Climate, curriculum and construction mark changes for 2017–2018 school year

The 2017–2018 school year will emphasize “student-centered” instructional strategies, according to superintendent Richard Perry.

Haddonfield Superintendent of Schools Richard Perry is a firm believer that today’s students think differently than the students of 10 or 20 years ago.

“The way [students] learn is different, and I think we have to alter our curriculum to meet those types of strategies and capacities for children, and also at the same time prepare them for what’s being taught at colleges and universities, especially with creative, divergent thinking,” Perry said.

Following a summer of extensive referendum construction making the schools unenterable at times, the doors of all five schools will reopen on Monday, Sept. 11 to begin a school year geared toward “student-centered” instructional strategies, according to Perry.

When students and faculty return, the most visible change will undoubtedly be the physical alterations that took place over the summer, Perry said. This summer, all of the schools had concrete work done on sidewalks and steps, and at Haddonfield Memorial High School, the stadium is receiving a major overhaul that will have teams that usually utilize the field displaced. The football team, for instance, will hold all of its home games at Cherry Hill High School West, Perry said.

Additionally, with construction on the high school’s B Wing continuing into the 2017–2018 school year, HMHS students will not have access to the cafeteria or gymnasium housed in that section of the school, Perry said. The ongoing construction is going to force the high school to get creative about where lunches are served. Utilizing the A wing gym and creating student lounges in sections of the hallways are a couple of the options the school has put forth, Perry said.

With construction timelines constantly changing, Perry said he is hesitant to give any sort of timetable as to when work on the B Wing or stadium will be completed, though he anticipates the B Wing out of commission for most of the year. Most of the major construction took place before the start of school, but limited parking, noise and general inconvenience will continue to be some of the byproducts of the ongoing construction, Perry said.

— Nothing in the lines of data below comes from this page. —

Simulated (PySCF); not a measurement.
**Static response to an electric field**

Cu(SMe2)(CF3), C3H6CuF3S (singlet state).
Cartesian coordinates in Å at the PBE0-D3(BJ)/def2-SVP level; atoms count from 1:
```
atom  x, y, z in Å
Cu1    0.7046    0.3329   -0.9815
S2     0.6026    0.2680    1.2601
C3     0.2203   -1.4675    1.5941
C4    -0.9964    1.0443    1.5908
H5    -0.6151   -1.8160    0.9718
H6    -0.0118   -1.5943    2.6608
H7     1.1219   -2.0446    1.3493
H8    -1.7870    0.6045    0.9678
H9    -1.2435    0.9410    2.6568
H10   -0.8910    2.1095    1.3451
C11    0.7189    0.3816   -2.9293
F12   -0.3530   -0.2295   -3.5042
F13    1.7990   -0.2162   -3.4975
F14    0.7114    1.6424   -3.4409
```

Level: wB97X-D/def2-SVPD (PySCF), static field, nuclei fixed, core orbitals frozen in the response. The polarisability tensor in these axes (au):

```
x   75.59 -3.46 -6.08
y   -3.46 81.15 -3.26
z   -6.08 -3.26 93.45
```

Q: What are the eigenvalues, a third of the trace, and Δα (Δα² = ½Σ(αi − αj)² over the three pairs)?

While the construction may be the most visible change, curriculum changes have the district thinking about how to continue to excel academically, Perry said. At HMHS, the school is adding its 22nd Advanced Placement course this year with the introduction of an AP Latin course, and the school has also added a new show choir course in an effort to increase the number of fine art electives. HMHS students will also have opportunities to participate in lab tech and American sign language internships run through the school to help develop a mentor and mentee relationship between staff and students.

Additionally, Haddonfield Middle School’s and HMHS’ science curriculum has been aligned to the Next Generation Science Standards.

“Staff has worked for the past two years to revise their curricula and are looking forward to integrating problem-solving, authentic learning experiences that foster a positive a student centered approach in science,” Middle School Principal Tracy Matozzo said.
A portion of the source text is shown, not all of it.